Donald Hobson answers What are the most plausible “AI Safety warning shot” scenarios?

Donald Hobson 26 Mar 2020 23:24 UTC
LW: 5 AF: 3
AF
A “AI safety warning shot” is some event that causes a substantial fraction of the relevant human actors (governments, AI researchers, etc.) to become substantially more supportive of AI research and worried about existential risks posed by AI.
A really well written book on AI safety, or other public outreach campaign could have this effect.
For many events, such as a self driving car crashing, it might be used as evidence for an argument about AI risk.

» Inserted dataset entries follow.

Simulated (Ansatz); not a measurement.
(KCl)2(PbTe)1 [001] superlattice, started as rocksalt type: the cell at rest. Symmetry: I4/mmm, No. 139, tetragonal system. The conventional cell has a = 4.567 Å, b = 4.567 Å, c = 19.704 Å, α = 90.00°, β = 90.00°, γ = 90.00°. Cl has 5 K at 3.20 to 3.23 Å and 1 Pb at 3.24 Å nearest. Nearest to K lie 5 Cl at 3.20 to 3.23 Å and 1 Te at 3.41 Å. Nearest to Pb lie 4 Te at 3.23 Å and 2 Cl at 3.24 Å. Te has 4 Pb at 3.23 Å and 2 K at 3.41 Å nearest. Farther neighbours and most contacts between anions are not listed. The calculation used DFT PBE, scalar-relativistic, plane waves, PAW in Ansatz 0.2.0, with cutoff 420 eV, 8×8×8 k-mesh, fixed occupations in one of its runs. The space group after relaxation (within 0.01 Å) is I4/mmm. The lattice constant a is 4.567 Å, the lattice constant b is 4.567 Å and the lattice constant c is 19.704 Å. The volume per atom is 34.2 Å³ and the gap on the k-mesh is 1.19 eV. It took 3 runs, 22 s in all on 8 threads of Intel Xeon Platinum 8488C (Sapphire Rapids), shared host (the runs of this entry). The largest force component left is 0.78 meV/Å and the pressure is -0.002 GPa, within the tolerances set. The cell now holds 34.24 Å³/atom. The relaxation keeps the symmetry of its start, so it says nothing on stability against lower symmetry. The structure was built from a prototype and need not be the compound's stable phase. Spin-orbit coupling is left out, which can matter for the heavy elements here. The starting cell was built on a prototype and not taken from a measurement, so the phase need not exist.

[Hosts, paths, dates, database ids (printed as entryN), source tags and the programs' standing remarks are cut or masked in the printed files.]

On to powerful AI systems causing harm, I agree that your reasoning applies to most AI’s. There are a few designs that would do something differently. Myopic agents are ones with lots of time discounting within their utility function. If you have a full super-intelligence that wants to do X as quickly as possible, such that the fastest way to do X will also destroy itself, that might be survivable. Consider an AI set to maximize the probability that its own computer case is damaged within the next hour. The AI could bootstrap molecular nanotech, but that would take several hours. The AI thinks that time travel is likely impossible, so by that point, all the mass in the universe can’t help it. The AI can hack a nuke and target itself. Much better by its utility function. Nearly max utility. If it can, it might upload a copy of its code to some random computer. (There is some tiny chance that time travel is possible, or that its clock is wrong) So we only get a near miss, if the AI doesn’t have enough spare bandwidth or compute to do both. This is assuming that it can’t hack reality in a microsecond.
There are a few other scenarios, for instance impact minimising agents. There are some designs of agents that are restricted to have a “small” effect on the future, as a safety measure. This is measured by the difference between what actually happens, and what would happen if it did nothing. When this design understands chaos theory, it will find that all other actions result in too large an effect, and do nothing. It might do a lot of damage before this somehow, depending on circumstances. I think that the AI discovering some fact about the universe that causes the AI to stop optimising effectively is a possible behaviour mode. Another example of this would be pascals mugging. The agent acts dangerously, and then starts outputting gibberish as it capitulates to a parade of fanciful pascals muggers.
- Daniel Kokotajlo 27 Mar 2020 0:12 UTC
  LW: 4 AF: 2
  AF Parent
  Thank you. See, this sort of thing illustrates why I wanted to ask the question—the examples you gave don’t seem plausible to me, (that is, it seems <1% likely that something like that will happen). Probably AI will understand chaos theory before it does a lot of damage; ditto for pascal’s mugging, etc. Probably a myopic AI won’t actually be able to hack nukes while also being unable to create non-myopic copies of itself. Etc.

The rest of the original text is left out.